I am trying to run pyspark in Zeppelin and python3 (3.5) against Spark 2.1.0. I have got the pyspark shell up and running with python3 but flipping over to Zeppelin connecting to the same local cluster gives:
Exception: Python in worker has different version 3.5 than that in driver 2.7, PySpark cannot run with different minor versions
I have modified the default spark-env.sh as follows: (unmodified lines omitted for brevity)
SPARK_LOCAL_IP=127.0.0.1
SPARK_MASTER_HOST="localhost"
SPARK_MASTER_WEBUI_PORT=8080
SPARK_MASTER_PORT=7077
SPARK_DAEMON_JAVA_OPTS="-Djava.net.preferIPv4Stack=true"

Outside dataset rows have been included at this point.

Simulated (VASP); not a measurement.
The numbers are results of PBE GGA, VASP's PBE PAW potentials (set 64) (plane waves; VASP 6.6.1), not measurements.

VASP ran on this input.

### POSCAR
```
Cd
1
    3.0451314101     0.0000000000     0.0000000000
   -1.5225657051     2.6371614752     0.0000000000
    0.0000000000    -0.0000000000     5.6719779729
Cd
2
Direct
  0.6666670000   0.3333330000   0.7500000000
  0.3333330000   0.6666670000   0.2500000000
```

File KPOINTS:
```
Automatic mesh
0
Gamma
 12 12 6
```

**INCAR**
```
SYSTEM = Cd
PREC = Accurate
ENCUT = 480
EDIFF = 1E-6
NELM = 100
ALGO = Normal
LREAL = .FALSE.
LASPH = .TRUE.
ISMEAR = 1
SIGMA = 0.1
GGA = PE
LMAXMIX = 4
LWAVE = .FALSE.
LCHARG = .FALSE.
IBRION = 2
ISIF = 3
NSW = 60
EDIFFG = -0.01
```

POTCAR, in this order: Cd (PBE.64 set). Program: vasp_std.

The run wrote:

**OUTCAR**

export PYSPARK_PYTHON=/Library/Frameworks/Python.framework/Versions/3.5/bin/python3
export PYSPARK_DRIVER_PYTHON=/Library/Frameworks/Python.framework/Versions/3.5/bin/ipython
Staring things up ./bin/pyspark
and all is good in the shell.
Zeppelin config has been modified in zeppelin-site.xml only to move the ui port away from 8080 to 8666. `zeppelin-env.sh' has been modified as follows: (showing only mods/additions)
export MASTER=spark://127.0.0.1:7077
export SPARK_APP_NAME=my_zeppelin-mf
export PYSPARK_PYTHON=/Library/Frameworks/Python.framework/Versions/3.5/bin/python3
export PYSPARK_DRIVER_PYTHON=/Library/Frameworks/Python.framework/Versions/3.5/bin/ipython
export PYTHONPATH=/Library/Frameworks/Python.framework/Versions/3.5/bin/python3
I've tried using Anaconda but python 3.6 is currently creating issues with Spark. Also, I've used a bunch of combinations of the above config settings w/o success.
There is a setting referenced in the configs zeppelin.pyspark.python
which defaults to python
but it is unclear from the docs how/where to adjust that to python3. To help eliminate OSX specifics, I was able to replicate this failure on LinuxMint 18.1 as well.
So I've been rifling through the Zeppelin docs and the Internet trying to find the proper config setting to get Zeppelin to run as a 3.5 driver. With hope I'm missing something obvious, but I cannot seem to track this one down. Hoping someone has done this successfully and can help identify my error.
Thank you.
Naturally, something worked right after posting this...
In the Zeppelin config at ./conf/interpreter.json, for one of my notebooks I found the config:
"properties": {
...
"zeppelin.pyspark.python": "python",
...
}
Changing this to:
"properties": {
...
"zeppelin.pyspark.python": "python3",
...
}
(Combined with the same settings as above)
Has had the desired effect of getting the notebook work with python 3.5. However, this seems a bit clunky/hacky and I suspect there is a more elegant way to do this. So I won't call this a solution/answer, but more of a work around.